His execution was carried out a day after both the U.S. Supreme Court and Missouri's Republican governor, Michael Parson, denied Collings clemency.
"Mr. Collings has received every protection afforded by the Missouri and United States Constitutions, and Mr. Collings' conviction and sentence remain for his horrendous and callous crime," Parson said in a statement.
"The State of Missouri will carry out Mr. Collings' sentence according to the Court's order and deliver justice."
In his final statement, Collings accepted that he was to die.
"Right or wrong I accept this situation for what it is," he wrote. "To anyone that I have hurt in this life I am sorry. I hope that you are able to get closure and move on. Regardless which side of this situation that you are on. You are in my prayers and I hope to see you in heaven one day."
Collings was convicted of first-degree murder by a jury and sentenced to death for the November 2007 murder of Rowan Ford.
He had confessed to killing the girl, who died by strangulation Nov. 3, 2007.

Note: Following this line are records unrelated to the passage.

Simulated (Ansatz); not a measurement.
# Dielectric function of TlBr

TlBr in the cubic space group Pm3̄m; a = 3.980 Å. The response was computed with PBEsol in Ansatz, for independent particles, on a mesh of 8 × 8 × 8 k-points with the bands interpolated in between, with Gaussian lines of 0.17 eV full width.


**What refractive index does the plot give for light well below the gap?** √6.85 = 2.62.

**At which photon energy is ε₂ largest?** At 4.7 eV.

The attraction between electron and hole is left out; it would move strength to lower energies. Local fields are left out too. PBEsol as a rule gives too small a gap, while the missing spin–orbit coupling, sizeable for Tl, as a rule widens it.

Collings was a family friend, having lived with Ford's mother, Colleen Munson, and stepfather, David Spears, for a time before the incident.
According to court documents, Collings had been drinking heavily and smoking marijuana along with Spears and another man at Spears' home while Munson was working the night of Nov. 2.
Leaving Ford alone at the house, the trio then went to Collings' trailer, where they continued drinking. After Spears and the other man left, Collings raced back to Spears' house, knowing he could beat them back, and picked up the sleeping Ford, whom he placed in his truck.
He then drove back to his trailer, where he assaulted her, which caused Ford to awake. Court documents state that Collings killed Ford with a cord after she saw his face in the moonlight.
Collings discarded her body in a Fox Hollow sinkhole. He then returned to the trailer where he burned his clothing, mattress and the cord used to kill Ford.
When Munson returned home from work the next morning, Spears had told her Ford spent the night at a friend's house, but when she never returned, she reported her daughter missing to police.
Ford's body was found on Nov. 9
Collings confessed to the crime. However, according to court documents and Collings' request for clemency, so did Spears, who told authorities he had been involved in both the rape, murder and disposal of his stepdaughter.
Spears was allowed to plead guilty to lesser related offenses after Collings received the death penalty and served 11 years in prison.
The sentencing disparity is one reason cited by Death Penalty Action in seeking to halt Collings' execution.
His clemency petition also cited his traumatic youth and "structurally abnormal brain." The document states that as a result of this condition, Collings, who is a father of two grown women, "suffers from functional deficits in awareness, judgment and deliberation, comportment, appropriate social inhibition and emotional regulation."
Collings was the fourth death row inmate to be executed in Missouri this year and the 23rd in the United States.